TONY ABBOTT: You know, this latter day Lady Macbeth will be saying "Out! Out foul spot! Out! Out foul spot!" But she said it and she will be judged by it. (here).

That's the sort of language we use on the pond, since the pond always prefers irrational and irrelevant metaphors, analogies and sundry stupidities to actual political debate. That's what we learn from the commentariat, who always prefer to evoke police states and North Korea and Adolf Hitler to settle things ...

Ever since the soup Nazi turned up on Seinfeld, it's been the approved form of discourse amongst the dangerous radical middle class, who always watch a sitcom before an argument over dinner ...

Is it any way to discuss and create policy? Is it any way to run a country? Of course not, which is why the commentariat, the pond, and now Abbott are singularly useless ...

Well someone's at last ticked off the mad Banquo's ghost at the kitchen table, muttering about the evils done, and it's here in Lady Gillard must confront climate change. (curiously changed from its online header Gillard's Macbeth Moment on Climate Change).

But not content with preposterous literary analogies, Tony 'Rasputin' Abbott has also called for a people's revolt.

Yes, not content with the fevered tormented demented sense of loss he feels in his own mind about how the leadership of the country has been snatched away from him ...

I have no spur
To prick the sides of my intent, but only
Vaulting ambition, which o'erleaps itself
And falls on the other.

... he wants the rest of the country to join in, over a scheme that owes its origins to the Howard government, of which he was a part, and yet it's just a reduced, tepid minor variation of a strategy he was a supporter of at the time, until the wind blew north by north west, and he changed his mind, until he changed his mind again ... And he has the cheek to berate Gillard for breaking trust ...

Talk about the pot and the kettle having a conversation on a rapidly heating stove ...

Meanwhile, poor hapless Tony Windsor has revealed he's had death threats - trust me they're as mad as hell in Tamworth, madder than a cut snake at a country music festival in January listening to the howling music in the century heat after downing a keg and ready to go out the back of Maguires to sort it out - and has suggested the debate might be going over the edge.

But that's the only style and strategy that Dr. No understands, and his current bout of dementia and hysteria must surely be causing some concerns for his more moderate colleagues. How do you deal with a leader that issues an order like this?

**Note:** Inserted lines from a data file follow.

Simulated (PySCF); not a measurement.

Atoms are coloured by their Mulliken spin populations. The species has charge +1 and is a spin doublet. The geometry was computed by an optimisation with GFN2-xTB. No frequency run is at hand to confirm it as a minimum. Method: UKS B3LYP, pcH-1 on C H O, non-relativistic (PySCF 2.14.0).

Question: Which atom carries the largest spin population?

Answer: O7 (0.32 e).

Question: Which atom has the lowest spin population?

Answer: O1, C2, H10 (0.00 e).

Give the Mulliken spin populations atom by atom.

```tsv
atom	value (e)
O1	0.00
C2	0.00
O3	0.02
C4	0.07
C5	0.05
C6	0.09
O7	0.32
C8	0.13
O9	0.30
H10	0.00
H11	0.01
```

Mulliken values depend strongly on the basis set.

Tony Abbott has ordered his troops to focus on the government during what will be a protracted climate change debate and to shelve their personal views so they do not become distracted by an internal fight over whether global warming is real. (MPs to ignore climate belief and attack on tax).

Yes, the chooks need to be herded, because some still don't believe in the crap of climate change, but for form, Abbott now believes in it, and leaves the dog whistling to others, while producing as much chaff and Lady Macbeth images as he can manage. In terms of literary assassinations, that's about equal to the pond dubbing him the Raskolnikov of his political generation. Oops, too deep? Let's just settle for him being Macbeth ...

Are we far away enough from actual climate science yet?

Can someone please immediately do an imitation of John Cleese strutting about, saying sssh, whatever you do, don't mention the war. The very heart and soul of the debate - what to do about climate change, and whether global warming is real - can't be mentioned, while we get all this phoney goose strutting and verbosity about another big new tax?

So no, Warren Truss, it's not about Julia Gillard being a liar, it's about what to do about climate change, unless you assume climate change science is crap, and unless you assume the Abbott scheme to thrust billions of taxpayers' dollars into the hands of big polluting industry isn't also a big new tax.

Abbott is standing dangerously close to the void, where he might simply tear everything down, so that he can indulge in the process of rebuilding it. But that kind of rhetoric and action has its own price. Just ask Macbeth ...

I have lived long enough: my way of life
Is fall'n into the sear, the yellow leaf;
And that which should accompany old age,
As honour, love, obedience, troops of friends,
I must not look to have; but, in their stead,
Curses, not loud but deep, mouth-honour, breath,
Which the poor heart would fain deny, and dare not.

Because if climate science is reasonably correct, or even half way towards being correct, with all the implications that flow from it, not for my generation, but for future generations, then the show pony routines that Abbott is mounting right at the moment, ill informed, rhetorical, gestural politics with the most shallow gutter appeals to the selfish in us all, are truly disgraceful, and will in the end produce a backlash ...

Meanwhile, it being Tuesday, we couldn't let it go without noticing the latest effort of the smirk, the prattling prat Peter Costello, giving the AFL yet another pasting in Big men fly into a fury at those who dare question the AFL.

It seems big Petey has only just noticed that around February, as a warm up to the season proper, there's always a juicy flow of sordid sex, drug and alcohol scandals before the professional footballers get out on the gladiatorial field and thump the shit out of each other for the pleasure of the paying punters ...

I guess when you're a pompous prick, seeing what unfolds beneath the lower hems of your garments often escapes you, but it's passing wondrous that Costello only seems to have noticed now, when he might have had a field day as a politician in any of the past decades. And instead he kept mum ...

Oh I almost forgot to mention, better than mum. He was number one ticket holder at Essendon for years, when it suited him, and until he got dumped after losing power, and he was replaced by Leigh Clifford, another mad Bomber. (Peter Costello dumped as number one Essendon ticketholder).

Strange to think of Costello as more a mad bomber than a smirk, but I think I can handle it. I've always thought of him as a typical hypocritical politician, so it won't be so hard ...

As usual, you only have to turn to the handy online Wiki to discover a List of Australian rules football incidents, sketchy some years, but nonetheless full of colour and movement from 1910 to the present, and with plenty of supporting documentation. Perhaps Costello could pay particular attention to what happened during the years he was a politician and in power and a show pony number one ticket holder trawling the footy punters for their votes and in a position to do something about the things he now complains about ...

Instead, after trawling through Milton Orkopoulos and Ricky Nixon, he concludes thusly:

A brave journalist could take up these issues. They should not expect a polite reaction from the industry. But everybody else would be interested in some real answers.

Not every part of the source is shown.